Governor Waiguru terms rice husks factory a major milestone

Kirinyaga County Governor Anne Waiguru says the construction of a rice husk factory in the County the first of its kind in the region is a major milestone for the County residents.

The project funded by the British Government saw Kerugoya/Kutus Municipality qualify, among other 12 municipalities, for a grant through the Sustainable Urban Economic Development (SUED) program.

Waiguru said that the project is a realization of the county’s vision to bring to an end the challenges that rice farmers in the county have encountered from time immemorial.

“While some farmers have been selling the husks at throw away prices, others burn them which causes environmental pollution”, said the governor noting that besides conserving the environment, the project will earn farmers more money from the rice by products.

With the construction of the factory, the county will now make boards from the husks which will in turn be used to make furniture an added value that will generate more income.

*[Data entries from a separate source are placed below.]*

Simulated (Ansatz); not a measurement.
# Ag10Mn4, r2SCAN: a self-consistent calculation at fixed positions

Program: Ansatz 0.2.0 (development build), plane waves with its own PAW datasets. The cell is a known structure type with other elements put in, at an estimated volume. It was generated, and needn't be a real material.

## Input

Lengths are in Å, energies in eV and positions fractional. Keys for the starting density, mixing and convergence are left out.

She said the factory will offer employment opportunities to county residents and also make Kerugoya/Kutus municipality an industrial hub that will be attractive to investors within and outside the rice husks value chain.

Before settling on the project, the governor said, the county government undertook a feasibility study to determine the level of pollution to the environment by rice husks, the quantity of husks produced and the most appropriate technologies for their value addition.

“We realised that as the largest rice producing county, we have tonnes of rice husks which can be processed to provide a cheaper and safer alternative to timber” said the governor noting that the project will also ease pressure on forests while at the same time improving local economy.

Rice husk boards are considered cheaper and denser than the plywood and conventional wood and therefore offers a timely and sustainable innovation to industry players who are grappling with scarcity and high cost of timber.

Currently, the rice husks are disposed through burning, dumping on the open fields or used as animal feeds and animal bedding posing a major threat to the environment, according to a report by National Environment Trust Fund (NETFund).

Governor Anne Waiguru has said that even though her initial plan was to use the rice husks boards to construct furniture for Early Childhood Development Education (ECDE) centres, the project will be expanded into the production of material for other projects including construction of affordable houses in line with President Uhuru Kenyatta’s Big 4 Agenda. Kirinyaga is one of the counties selected for implementation of the affordable housing project.

Other leaders in the county have praised Governor Waiguru for securing the funding for the project saying it has brought great relief to the rice farmers.

Mwea Member of Parliament, Kabinga Wachira praised the step by the governor to ensure that rice farmers, majority of who come from his constituency, can benefit from a project of such magnitude.

Over 7,000 farmers grow rice under Mwea Irrigation Scheme with hundreds of others having rice paddies in other areas. This number is expected to rise after the completion of the ongoing construction of Thiba Dam.

Kirinyaga County Assembly Leader of Majority, who is also the Kerugoya MCA Kamau Murango has also hailed the governor for the efforts she put in to secure the funds.  He said that the project will go a long way in assisting residents of the rice growing county and also make Kerugoya grow.

“I grateful and proud of the governor for this milestone and I am now appealing to all other leaders in the county to support the project and not to start haggling about the location of the project saying that should be the prerogative of the county government to decide as per the conditions of the grant.